Note: The Table data type and the syntax for manipulating tables is built in to Pyret without needing any imports; however, using the Reducers or the functions in Advanced Table Manipulation require the import line above.
3.6.1 Creating Tables
A simple Table can be directly created with a table: expression, which lists any number of columns, with optional annotations, and then any number of rows. For example, this expression creates a table with three columns, name, age, and favorite-color, and three rows:
my-table = table: name :: String, age :: Number, favorite-color :: String row: "Bob", 12, "blue" row: "Alice", 17, "green" row: "Eve", 13, "red" end
Indeed, my-table is used as a running example in much of the following.
3.6.2 Loading Tables
Pyret supports loading spreadsheets from Google Sheets and interpreting them as Pyret tables.
Currently no public interface for creating additional sources beyond Google Sheets is supported.
You can import most relevant file types, including .xlsx, into Google Sheets, and then into Pyret, so you should be able to get almost any tabular data into Pyret with a little effort.
In Google Sheets, you create a file, referred to as a "spreadsheet" that contains one or more grids called "sheets." Excel refers to the file as a "workbook" and each grid as a "worksheet." We will follow Google Sheets’ nomenclature.
Pyret assumes each sheet contains only one table of neatly formatted data, without skipping columns or extra comments other than an optional single header row at the top.
As a simple and consistent example, let’s say we wanted to import the my-table data from a spreadsheet.
To import this data into a Pyret program, you need to get the spreadsheet’s unique Google ID. The easiest way to do this is to click on the blue Share button in the upper right.
If you don’t want to share your spreadsheet with anyone else, click Advanced in the lower right of the Share with others dialog, then copy the Link to share, highlighted in orange below, and paste it into your Pyret definitions area (or another editor).
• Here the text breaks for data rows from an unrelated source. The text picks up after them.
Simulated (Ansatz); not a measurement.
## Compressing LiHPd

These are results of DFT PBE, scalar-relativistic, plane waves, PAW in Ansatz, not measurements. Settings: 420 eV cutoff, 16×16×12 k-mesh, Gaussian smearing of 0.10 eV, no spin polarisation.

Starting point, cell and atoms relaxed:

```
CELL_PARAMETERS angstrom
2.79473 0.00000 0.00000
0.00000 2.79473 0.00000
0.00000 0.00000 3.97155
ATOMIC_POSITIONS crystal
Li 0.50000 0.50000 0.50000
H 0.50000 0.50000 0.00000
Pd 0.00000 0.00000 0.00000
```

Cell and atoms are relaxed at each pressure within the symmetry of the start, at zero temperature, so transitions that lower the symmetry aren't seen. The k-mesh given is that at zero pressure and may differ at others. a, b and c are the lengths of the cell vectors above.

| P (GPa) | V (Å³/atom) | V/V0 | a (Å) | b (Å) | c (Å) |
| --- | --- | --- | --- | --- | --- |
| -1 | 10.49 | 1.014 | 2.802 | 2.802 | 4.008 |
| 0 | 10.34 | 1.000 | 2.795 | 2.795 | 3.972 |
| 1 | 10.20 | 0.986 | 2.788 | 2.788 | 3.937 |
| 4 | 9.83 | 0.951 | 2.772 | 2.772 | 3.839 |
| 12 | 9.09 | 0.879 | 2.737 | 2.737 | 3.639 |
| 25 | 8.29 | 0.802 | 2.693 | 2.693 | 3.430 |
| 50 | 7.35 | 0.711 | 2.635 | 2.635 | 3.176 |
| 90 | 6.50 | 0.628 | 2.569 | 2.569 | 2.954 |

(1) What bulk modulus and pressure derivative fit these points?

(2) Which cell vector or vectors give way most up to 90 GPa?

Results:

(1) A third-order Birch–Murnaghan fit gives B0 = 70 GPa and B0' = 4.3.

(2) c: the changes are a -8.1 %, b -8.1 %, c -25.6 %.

The URL will look something like
https://docs.google.com/spreadsheets/d/1BAexzf08Q5o8bXb_k8PwuE3tMKezxRfbKBKT-4L6UzI/edit?usp=sharing
The Google ID is the part between /d/ and /edit..., in this case:
1BAexzf08Q5o8bXb_k8PwuE3tMKezxRfbKBKT-4L6UzI
If you do want to share the spreadsheet with others, click on the blue Share button as above, and then click Get sharable link, choose the appropriate level of sharing, and copy the URL to get the Google ID as above.
Now you can load the spreadsheet into your Pyret program:
import gdrive-sheets as GS imported-my-table = GS.load-spreadsheet("1BAexzf08Q5o8bXb_k8PwuE3tMKezxRfbKBKT-4L6UzI")
You can use include instead of import as... to cut down on some typing by omitting the GS. before the tables module functions.
include gdrive-sheets imported-my-table = load-spreadsheet("1BAexzf08Q5o8bXb_k8PwuE3tMKezxRfbKBKT-4L6UzI")
We’ll use import and the prefix GS. in the following examples. If you use include, omit GS. where used below.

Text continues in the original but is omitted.